Interaction of \U/\L and \u/\l escapes are undocumented #5467

p5pRT · 2002-05-16T11:18:07Z

Migrated from rt.perl.org#9360 (status was 'open')

Searchable as RT9360$

p5pRT · 2002-05-16T11:18:07Z

From scs@superior.inland-sea.com

This is a bug report for perl from scs@di.org,
generated with the help of perlbug 1.33 running under perl v5.6.1.

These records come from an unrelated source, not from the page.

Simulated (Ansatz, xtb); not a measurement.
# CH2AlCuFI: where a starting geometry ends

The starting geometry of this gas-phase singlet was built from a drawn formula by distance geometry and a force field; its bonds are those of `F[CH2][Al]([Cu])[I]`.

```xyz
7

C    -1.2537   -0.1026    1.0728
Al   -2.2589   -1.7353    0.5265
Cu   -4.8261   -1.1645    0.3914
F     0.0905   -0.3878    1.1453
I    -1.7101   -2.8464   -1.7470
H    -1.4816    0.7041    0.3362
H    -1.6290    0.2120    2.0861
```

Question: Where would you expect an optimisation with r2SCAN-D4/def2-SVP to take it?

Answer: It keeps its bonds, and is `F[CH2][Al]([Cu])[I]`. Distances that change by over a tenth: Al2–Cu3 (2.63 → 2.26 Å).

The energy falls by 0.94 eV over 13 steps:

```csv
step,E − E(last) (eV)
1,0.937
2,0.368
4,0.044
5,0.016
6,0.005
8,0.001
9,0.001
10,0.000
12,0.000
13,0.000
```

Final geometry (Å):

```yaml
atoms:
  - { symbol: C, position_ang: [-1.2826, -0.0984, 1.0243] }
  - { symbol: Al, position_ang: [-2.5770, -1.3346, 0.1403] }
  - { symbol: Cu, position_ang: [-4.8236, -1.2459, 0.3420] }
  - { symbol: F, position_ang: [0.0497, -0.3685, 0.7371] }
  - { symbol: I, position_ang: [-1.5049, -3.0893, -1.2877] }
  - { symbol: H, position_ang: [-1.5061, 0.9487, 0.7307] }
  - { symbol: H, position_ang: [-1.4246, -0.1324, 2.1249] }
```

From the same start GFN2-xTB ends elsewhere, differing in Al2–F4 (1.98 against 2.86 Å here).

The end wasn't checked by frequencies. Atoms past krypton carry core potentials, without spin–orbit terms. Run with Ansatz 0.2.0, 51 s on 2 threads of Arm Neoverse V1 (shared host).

When doing case manipulation with \L, \U, \l and \u, the result of
mixed operations are unexpected and (IMHO) a bug. The following
script:

use strict;
print "host\unaMe is in lower case except for the N and M.\n";
print "\Lhost\unaMe\E is in lower case, even the N.\n";

prints

hostNaMe is in lower case except for the N and M.
hostname is in lower case, even the N.

with both perl5.6.1 and perl5.00503. In the second line printed,
I believe that the proper functioning should be to capitalize the
N in hostname.

One might argue that these are functional (and indeed, they may
be implemented internally as functions), so that the second print
is interpreted something like:

print lc( "host" . uc( "n" ) . "aMe" ) .
" is in lower case, even the N.\n" );

I believe that a state-wise interpretation is more reasonable, ie,
at the beginning of \L the state becomes `force characters to lower
case until \E seen.' When the \u is seen the state switches to
`force next char to upper case, then revert to previous state'.
The \E means abandon all forcing of case.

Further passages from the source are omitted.